In its first pass at proposed regulatory language aimed at reining in abuses in federal financial aid programs, the U.S. Education Department on Monday recommended eliminating 12 exceptions to a 1992 law that barred colleges from paying admissions officers based on their success in enrolling students.
The proposal on incentive compensation is one of 14 that department officials sent Monday to members of a team of college officials, advocates for students, and others charged with negotiating possible changes in federal regulations governing the integrity of the aid programs. The negotiated rule making panel discussed the various issues on its agenda at a four-day meeting last month; its second meeting, to discuss the proposals circulated by the department Monday, is set for next week.
Incentive compensation is among the most contentious topics on the panel’s plate. Congress acted in 1992 to bar financial aid-eligible colleges and universities from paying commissions, bonuses or any other incentives to recruiters based on their success in getting students to enroll and apply for financial aid, out of concern (stoked by a wave of scandals involving for-profit colleges in the late 1980s) that recruiters would bring in unqualified students to boost their own compensation and their institutions’ bottom lines.

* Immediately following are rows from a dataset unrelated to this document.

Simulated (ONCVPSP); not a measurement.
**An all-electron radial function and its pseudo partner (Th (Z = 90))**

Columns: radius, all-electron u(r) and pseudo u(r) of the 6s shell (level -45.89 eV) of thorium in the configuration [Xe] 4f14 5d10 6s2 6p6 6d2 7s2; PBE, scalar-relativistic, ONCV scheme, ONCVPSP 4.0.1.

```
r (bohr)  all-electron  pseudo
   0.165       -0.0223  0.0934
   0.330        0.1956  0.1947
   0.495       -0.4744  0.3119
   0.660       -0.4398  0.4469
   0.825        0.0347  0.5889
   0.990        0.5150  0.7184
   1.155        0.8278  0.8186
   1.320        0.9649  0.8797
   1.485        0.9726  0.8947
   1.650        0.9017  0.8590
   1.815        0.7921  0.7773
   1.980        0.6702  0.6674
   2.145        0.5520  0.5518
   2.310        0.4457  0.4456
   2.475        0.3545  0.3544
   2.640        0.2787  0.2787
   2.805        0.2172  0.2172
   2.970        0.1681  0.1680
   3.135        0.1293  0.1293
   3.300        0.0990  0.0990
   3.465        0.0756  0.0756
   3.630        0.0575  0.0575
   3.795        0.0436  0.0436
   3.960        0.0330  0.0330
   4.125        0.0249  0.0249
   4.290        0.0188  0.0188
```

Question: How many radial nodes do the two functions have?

A decade later, though, Congress added a series of 12 "safe harbors" to the regulations, specifying kinds of compensation that were permitted under the law. Among the safe harbors are a provision for up to two salary or hourly wage adjustments in any 12-month period, profit-sharing bonus plans that apply to all of an institution’s full-time employees, and token recruiting gifts to students and alumni with a fair market value of no more than $100.
In formulating an agenda for the current round of rule making, the Obama administration — influenced by concerns expressed by consumer rights advocates and groups like the National Association for College Admission Counseling — focused on incentive compensation and signaled its intent to eliminate the safe harbors.
And that’s precisely what it proposed doing in the incentive compensation proposal it shared Monday. "Consistent with the majority of the comments made by the participants [at November’s meeting], the Department believes that the specific language of the  statute is clear, and that the elimination of all of the regulatory ‘safe harbors’ would best serve to effectuate congressional intent" the draft proposal states.
Under the proposal, the department suggests draft regulatory language that says of a college in compliance with federal law: "It will not provide any commission, bonus, or other incentive payment based directly or indirectly upon success in securing enrollments or financial aid to any person or entity engaged in any student recruiting or admission activities or in making decisions regarding the awarding of student financial assistance, title IV, HEA program funds, except that this regulation shall not apply to the recruitment of foreign students residing in foreign countries who are not eligible to receive Federal student assistance."
The way federal negotiated rule making works, draft regulatory proposals like the ones the Education Department distributed Monday are the starting point for negotiations, and federal agencies often stake out aggressive positions that sometimes get watered down or negotiated to a compromise. That will certainly be what officials of for-profit institutions will be seeking, as they favor the 2002 exceptions to the 1992 law.
Among the other proposals released Monday:
The department opted not to put forward "at this time" regulatory language that would define the term "gainful employment" in the requirement that vocationally oriented colleges show that they "prepare students for gainful employment in a recognized occupation" to qualify for federal financial aid. But department officials say they are considering two options for determining whether institutions are ensuring gainful employment for their students. One would require a college to show a "reasonable relationship" between the price a student is charged for the program and the "value added," which the department suggests could be defined as the difference between the salary earned by the average graduate of the program and the average high school graduate. "Another approach," the department’s document states, "would be to look at whether a student’s starting annual income is adequate to repay the average debt service obligation for someone completing a specific program, while still having an adequate amount available to meet living expenses."
The department suggests significantly increasing the number and types of "misrepresentations" to students that can get a college in hot water, to include more aspects of the institution’s academic requirements, state approval of specific academic programs, and information about the availability of financial aid.